1956 season presented me with a mystery of sorts as the papers announced that NASCAR and Stockton 99 Speedway were returning to the Hardtop models. The Jalopies were still in force right to the end of the 55 season, and the crowd counts were strong, showing no need for change. The hardtops were faster, using V-8 engines, and offered a wider wheelbase to control the roll over's that caused considerable damage, but again were much more expensive. None of the 'memories' I could tap could give me more of a solid answer for the change than the old adage "why did you climb the mountain'? Because it was there". A possible guess on my part is that the WAR saction Jalopy drives continued at other tracks, while NASCAR held control of the Hardtops and hence the switch.
     Newspaper reports on the opening day race showed Bert McMillan of Manteca in a 1940 Mercury, and Charley Sanchez of Ripon in a 1937 Buick Roadmaster, dubbed "the mile long racer".
     Several well known drivers of today made inconspicuous debuts this season, one being an eighteen yew-old youngster who signed in the pits as 'Stoneage Jackson'. He used the name to keep his racing habit hidden from his parents and notched a second place heat finish on May 12th. He would go on to become the first three time Stockton champion and two time west coast Grand National champion piling up a still record number of 54 Grand National wins and 51 Stockton feature victories. Stoneage Jackson was none other than west coast racing legend Jack McCoy of Modesto. So the story goes, young Jack was standing at a pit meeting at Modesto Stadium in 1955, when he heard a driver complain about his dented oil pan and dead battery, and remark that for twenty-five bucks he would sell the 'old wrack'. Up stepped Jack to grab the 'souped up Ford and the rest is history.

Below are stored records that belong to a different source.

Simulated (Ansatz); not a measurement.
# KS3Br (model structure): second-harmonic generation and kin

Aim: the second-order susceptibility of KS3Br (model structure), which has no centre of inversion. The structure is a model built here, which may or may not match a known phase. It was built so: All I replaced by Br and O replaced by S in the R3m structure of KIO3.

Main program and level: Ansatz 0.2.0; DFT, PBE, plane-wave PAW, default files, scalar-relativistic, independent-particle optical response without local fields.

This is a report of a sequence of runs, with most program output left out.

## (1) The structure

     Second place heat finishes may have been the lucky charm in those days as; two weeks later the same position was noted for a driver that had been racing at other area tracks since 1952. This driver would become the winningest driver of all time at Stockton and possibly on the entire west coast. His name .... Johnny Brazil.
     A driver named Johnny Blackwell Sr. picked up his first feature victory at Stockton on June ninth. He was the father of our very own John Blackwell, a Speedway official and corner worker for many of the past season's.
     Yet one more of Todays active drivers made a first showing in track records on August fourth of this year, this time with a heat third. This driver never won the big one's never took the feature championship titles, and never had to fight off the reporters looking for quotes. Instead he raced, week after week, year after year, with a heart second to none in his love for the sport, his fellow drivers, and the fans. A driver that I firmly believe has attained a position of love and admiration higher than my large number of the 'forgotten' champion's in this history, and a man I am personally proud to call 'my friend' . His title of 'The Racing Mailman' is still enough to make him instantly known as George Silva.